Whether truck, rail, air or jitney, transportation companies often have a public relations problem.
True story. I was working on an expert witness case with a law firm here in Atlanta a few years ago. It was completely unrelated to the story I am about to provide. I was there one day for depositions and those of us on our case were warned that people involved with another case would be in the offices that day and they expected some potential problems.
What was that case of which they spoke? Several nursing students, in one or two cars (I don't remember exactly) had been killed in an accident with a semitruck several months before. This particular day was the day for the families to vent their agony on the trucking company. Law firms representing both sides were apparently present, as well as the trucking company owner from another state. The mothers came in and were in the hallway. Each one was wearing a specially design brooch with a picture of her daughter in it. Apparently they all had their opportunity to chew on the trucking company owner.
I don't know the trucking company; I don't know anything about their safety record. All I know is some promising young lives were lost and the trucking company was getting the brunt of the family's wrath, probably rightly so. Insurance companies no doubt paid big claims, but the lives were never to be returned.
Over forty years ago, I ran a little consulting firm in the Midwest for a few years. Several of our clients were railroads, for whom we investigated accidents. Often this was the same sort of scenario, although our role kept us from witnessing the grief-stricken confrontations.

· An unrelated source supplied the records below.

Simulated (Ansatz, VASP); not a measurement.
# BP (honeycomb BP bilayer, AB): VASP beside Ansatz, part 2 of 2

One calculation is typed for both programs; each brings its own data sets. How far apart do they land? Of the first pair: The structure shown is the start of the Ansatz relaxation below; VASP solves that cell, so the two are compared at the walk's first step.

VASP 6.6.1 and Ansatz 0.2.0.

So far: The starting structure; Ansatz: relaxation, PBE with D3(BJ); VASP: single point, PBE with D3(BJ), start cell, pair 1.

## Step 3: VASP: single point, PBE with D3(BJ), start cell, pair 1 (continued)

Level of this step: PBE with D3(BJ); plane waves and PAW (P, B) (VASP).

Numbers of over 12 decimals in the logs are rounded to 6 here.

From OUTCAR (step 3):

The point, however, is this. The public relations issues with transportation often boil down to physics problems. Visibility and sound are two of the obvious problems. The big one, however, is the disparate weight and speed (Force = mass times acceleration) of truck and trains versus anything that may be in their way. You can do safety training all week, but if a set of conditions pops up for which you did not train or in which there is operator error, big things always "win" over littler things.
Hence public relations is paramount (as well as good liability insurance policies). You must have an active public relations program if you hope to survive a horrific accident. Look at the hapless Boeing 737 Max. Boeing no doubt has plenty of insurance and so do the airlines. But nearly 500 lives have been lost in two accidents apparently due to poor management. There is not enough insurance in the world, not deep enough pockets to overcome this problem anytime soon. Do you think I will ever fly on a Boeing 737 Max? Highly unlikely. Could better PR have helped my attitude towards this? Highly likely.
For safety this week, we already have our subject above. Large moving objects on your site, on the highway, in the air or in the water are dangerous. Training is paramount.